Survey reveals data on illegal immigration




UCSD professor emeritus Wayne Cornelius recently presented his survey results, facts and views regarding illegal immigration in the United States at a colloquium for the UCSD Chancellor’s Associates.

He observed that enforcement of existing immigration laws is extremely difficult, if not impossible, due to the conflicting interests of employers. That being the case, the resolution of the problem has to start with congressional action.

Cornelius’ topic for the associates event was “Toward a Smarter and More Just U.S. Immigration Policy: What Mexican Migrants Can Tell Us.”

His revelations included the fact that most illegal Mexican workers are employed in the construction and service industries, not, as is generally believed, in agriculture. He also said that the border fencing has been extremely expensive and largely ineffective.

He noted that the size of the U.S. Border Patrol has more than quintupled since 1992. The 600 miles of pedestrian fencing completed by November 2009, representing 31 percent of the border, has cost between $3.6 million and $16 million per mile to construct. He estimated that $9.6 billion has been spent on fence construction and maintenance since 2006. Nevertheless, consistently more than 90 percent of the illegal immigrants interviewed in the survey said they were able to eventually gain the desired entry to the U.S.

Though border apprehensions in the San Diego area have risen since 2005, the overall rate has declined. The number of apprehensions declined 23 percent in 2009 versus 2008, due, Cornelius thought, to the fewer available jobs. He also demonstrated with survey data that the illegal population is sensitive to the availability of employment.

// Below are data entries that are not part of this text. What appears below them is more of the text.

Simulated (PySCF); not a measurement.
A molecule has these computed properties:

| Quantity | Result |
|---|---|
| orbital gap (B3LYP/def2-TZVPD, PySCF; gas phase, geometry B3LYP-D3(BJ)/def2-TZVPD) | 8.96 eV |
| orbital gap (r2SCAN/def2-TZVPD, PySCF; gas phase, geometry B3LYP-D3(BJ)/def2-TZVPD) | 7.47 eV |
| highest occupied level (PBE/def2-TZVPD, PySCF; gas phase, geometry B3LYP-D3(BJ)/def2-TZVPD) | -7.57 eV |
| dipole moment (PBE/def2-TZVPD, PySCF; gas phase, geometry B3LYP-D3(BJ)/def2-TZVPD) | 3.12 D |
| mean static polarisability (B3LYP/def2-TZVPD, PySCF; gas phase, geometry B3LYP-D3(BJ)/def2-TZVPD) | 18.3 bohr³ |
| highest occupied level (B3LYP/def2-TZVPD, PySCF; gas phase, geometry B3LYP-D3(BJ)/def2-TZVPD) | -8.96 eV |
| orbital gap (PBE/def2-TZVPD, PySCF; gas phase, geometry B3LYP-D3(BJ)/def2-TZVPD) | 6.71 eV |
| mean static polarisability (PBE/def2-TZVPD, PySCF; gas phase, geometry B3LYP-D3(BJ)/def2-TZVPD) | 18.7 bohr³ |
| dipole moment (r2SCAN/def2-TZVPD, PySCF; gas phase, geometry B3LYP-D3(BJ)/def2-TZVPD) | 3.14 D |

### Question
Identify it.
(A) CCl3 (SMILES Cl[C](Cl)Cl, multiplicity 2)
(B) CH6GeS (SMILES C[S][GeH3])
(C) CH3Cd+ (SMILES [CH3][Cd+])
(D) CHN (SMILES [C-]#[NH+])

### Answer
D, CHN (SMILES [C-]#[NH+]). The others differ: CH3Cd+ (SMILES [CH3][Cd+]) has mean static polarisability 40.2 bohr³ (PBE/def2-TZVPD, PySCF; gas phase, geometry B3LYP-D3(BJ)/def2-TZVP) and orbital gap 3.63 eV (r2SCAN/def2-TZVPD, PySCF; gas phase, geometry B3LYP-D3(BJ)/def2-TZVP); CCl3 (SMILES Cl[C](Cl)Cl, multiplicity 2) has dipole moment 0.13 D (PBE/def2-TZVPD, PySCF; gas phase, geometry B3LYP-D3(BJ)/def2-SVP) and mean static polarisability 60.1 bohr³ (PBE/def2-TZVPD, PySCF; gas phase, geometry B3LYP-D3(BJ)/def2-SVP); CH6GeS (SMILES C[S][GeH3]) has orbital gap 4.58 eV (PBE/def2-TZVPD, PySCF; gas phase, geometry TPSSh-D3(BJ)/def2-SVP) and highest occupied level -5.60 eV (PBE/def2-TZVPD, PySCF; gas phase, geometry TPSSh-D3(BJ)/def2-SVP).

There are 250 million point-of-entry border crossings annually, 30,000 per hour, and it is reported that less than 1 percent of those entering the country with false papers are apprehended.

The professor’s survey showed that Mexicans fear in illegal border crossing: Mexican bandits, 35.2 percent; natural hazards (extreme climate), 23 percent; Border Patrol agents, 21.3 percent; being jailed if apprehended, 7.3 percent; not being able to find work in the U.S., 5.8 percent; border fences (“the wall”), 4.7 percent; and Mexican police, 2.6 percent.

In response to a question, Cornelius responded that enforcing the existing law(s) against hiring illegal workers by imposing significant punitive fines and criminalization of employers would bankrupt many small businesses and result in the unemployment of American workers. He also said that detection of illegal employment would be difficult.

The questioner then suggested that a reward of 10 percent of the fine be paid to the informers, as a means of ensuring the cooperation of those having knowledge of the violations.

Cornelius said he believes the best approach to the immigration problem is a cooperative Mexican–American government developmental approach in which there would be construction projects in the high immigrant sending areas of Mexico. He believes that creating more and better jobs in Mexico will reduce the flow of immigrants to the U.S.